Call for abstracts: Postautomation? Exploring democratic alternatives to Industry 4.0 (An international research symposium, 11-13 September 2019, Science Policy Research Unit, University of Sussex, UK)
We are delighted to invite proposals for papers for the International Research Symposium on Post-Automation? Towards Democratic Alternatives to Industry 4.0, taking place at the Science Policy Research Unit, University of Sussex, 11-13 September 2019. The Symposium will explore the idea of post-automation, critically and constructively. Theoretically-informed and empirically-grounded papers that address what a “post-automation” vantage point might bring to ongoing debates are welcomed. Papers may discuss the following issues: how societies produce and consume – in light of social concern for sustainable developments: dignified work and social justice and democratic technology; a business-led push for Industry 4.0; and the circular economy.
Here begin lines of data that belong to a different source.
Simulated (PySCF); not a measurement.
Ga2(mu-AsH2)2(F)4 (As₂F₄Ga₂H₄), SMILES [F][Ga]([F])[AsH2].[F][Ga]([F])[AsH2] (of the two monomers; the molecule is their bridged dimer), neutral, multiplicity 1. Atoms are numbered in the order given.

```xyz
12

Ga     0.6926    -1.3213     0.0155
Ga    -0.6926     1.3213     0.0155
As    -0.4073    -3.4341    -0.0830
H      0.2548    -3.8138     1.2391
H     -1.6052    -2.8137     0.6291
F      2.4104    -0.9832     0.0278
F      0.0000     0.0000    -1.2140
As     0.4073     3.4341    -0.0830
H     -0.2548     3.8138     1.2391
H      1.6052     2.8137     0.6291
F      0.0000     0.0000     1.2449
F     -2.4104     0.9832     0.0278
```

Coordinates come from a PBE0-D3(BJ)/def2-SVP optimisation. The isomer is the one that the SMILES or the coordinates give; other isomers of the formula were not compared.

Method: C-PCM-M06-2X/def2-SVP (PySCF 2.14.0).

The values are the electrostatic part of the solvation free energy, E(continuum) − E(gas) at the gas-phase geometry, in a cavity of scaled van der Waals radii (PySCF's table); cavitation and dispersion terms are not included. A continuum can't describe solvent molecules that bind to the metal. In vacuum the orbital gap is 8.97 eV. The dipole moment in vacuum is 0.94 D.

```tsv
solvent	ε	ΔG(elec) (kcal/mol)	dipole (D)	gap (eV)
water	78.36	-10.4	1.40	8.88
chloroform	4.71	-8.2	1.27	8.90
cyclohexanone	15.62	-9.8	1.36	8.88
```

Post-automation is a concept in the making. The idea is sparked by the observation that, globally, groups of people are appropriating and hacking digital technologies for design, prototyping, and manufacture that were implicated initially in successive waves of automation: code, sensors, actuators, computer numerically controlled machine tools, design software, microelectronics, internet platforms, 3D scanners/printers, video, etc. Yet, in place of logics typical in automation, such as enhanced labour productivity, managerial control, economic growth, people are subverting these technologies for other purposes – human creativity, dignified work, and sustainable production and consumption – and situating these activities in non-industrial and new-industrial spaces. The Symposium will interrogate these technological turnarounds: from their human-displacing and human-disciplining origins, through to the creative experiments and prototypes today. In short, exploring post-automation possibilities.
Clues and hints about post-automation emerge in diverse places: hackerspaces, makerspaces and fablabs; citizen monitoring platforms and open science projects; open hardware platforms and grassroots innovation initiatives; new crafting practices; repair, repurposing and upcycling workshops; libraries and educational institutes opening technology to popular experimentation; citizen laboratories and DIY urbanism; workplace struggles for human-centred, democratic technology. Many of these places work through networks that cut across conventional categories; appearing simultaneously to constitute a movement and infrastructure for social relations with technology radically different to the depopulated visions of cyber-physical systems in Industry 4.0.